MUNICH (Reuters) – Siemens (SIEGn.DE) came under increased pressure from climate change protesters and its own shareholders on Wednesday over a contract to supply an Australian coal mine, demanding that Chief Executive Joe Kaeser cancel the deal.
About 200 people with banners and megaphones protested against the agreement to supply signaling technology outside the Munich arena where the German engineering company was holding its annual general meeting.
Inside, a procession of shareholders queued up to support their call, worried about the environmental impact and carbon emissions from the project.
As the company announced weaker-than-expected earnings, Kaeser said Siemens would become climate neutral by 2030 and it was “almost grotesque” that it had been singled out by environmentalists for criticism.

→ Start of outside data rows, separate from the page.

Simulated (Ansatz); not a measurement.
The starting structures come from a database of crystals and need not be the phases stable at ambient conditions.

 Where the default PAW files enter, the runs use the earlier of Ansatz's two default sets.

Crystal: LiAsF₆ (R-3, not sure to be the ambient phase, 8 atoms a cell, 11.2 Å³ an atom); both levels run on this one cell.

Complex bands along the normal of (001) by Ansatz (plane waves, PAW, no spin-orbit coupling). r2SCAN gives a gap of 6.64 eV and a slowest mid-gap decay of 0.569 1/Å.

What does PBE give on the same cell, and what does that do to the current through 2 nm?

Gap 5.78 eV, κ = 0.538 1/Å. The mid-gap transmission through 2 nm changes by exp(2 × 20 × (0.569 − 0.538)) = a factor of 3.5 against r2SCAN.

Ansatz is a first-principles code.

“The claims raised are legitimate ones, but they don’t bring about solutions right away,” Kaeser told reporters.
Under the contract agreed last year, Siemens will provide signals technology for a railway line to transport coal from a remote coal mine run by India’s Adani Group (ADEL.NS) in Queensland.
Before Wednesday’s meeting, protesters unfurled a banner on Siemens’ Munich headquarters that declared: “Bushfires start here – stop Adani”.
Murrawah Johnson, from an Australian indigenous group, told the AGM that Siemens had not checked properly whether the traditional owners supported the coal mine project.
“We have said time and again in a clear voice no to this project,” he said.
Helena Marschall, a 17-year-old member of environmental group Fridays for Future, accused Siemens of hypocrisy by posing as a climate protection company while taking on environmentally damaging contracts.
“A company that is truly sustainable can no longer afford to support fossil-fuel projects. Contracts will have to be broken not just in Australia, but all over the world,” she said.
Shareholders also expressed concern about the impact of the 18-million-euro ($19.80 million) contract and the damage it could do to Siemens’ reputation.
“With a careful examination of all environmental and reputational risks, Siemens should never have signed this contract,” said Vera Diehl, a portfolio manager from Union Investment, which owns a 0.6% stake.
Siemens reported first-quarter results that missed forecasts after a slowdown in its industrial automation business and problems in its power and gas and wind power operations.
Siemens’ industrial operating profit fell 30% to 1.43 billion euros ($1.58 billion), missing analyst forecasts for 1.88 billion euros in a consensus gathered by the company.
Revenue rose slightly to 20.32 billion euros, undershooting estimates for 20.63 billion euros.
The company confirmed its guidance of full-year earnings per share in the range of 6.30 to 7.00 euros after posting 1.33 euros during the first quarter.
“We have had better quarters in the past,” Kaeser said, but added that Siemens would make up ground in the second half and hit its targets after a slow start.
Despite the downturn, the company’s plan to spin off its energy business and merge it with its wind power operations remained on track for September, he said.
On Tuesday Siemens said it would buy Iberdrola’s IBE.MC 8.1% stake in Siemens Gamesa renewable energy (SGREN.MC) for 1.1 billion euros and transfer the shares into its new Siemens Energy unit.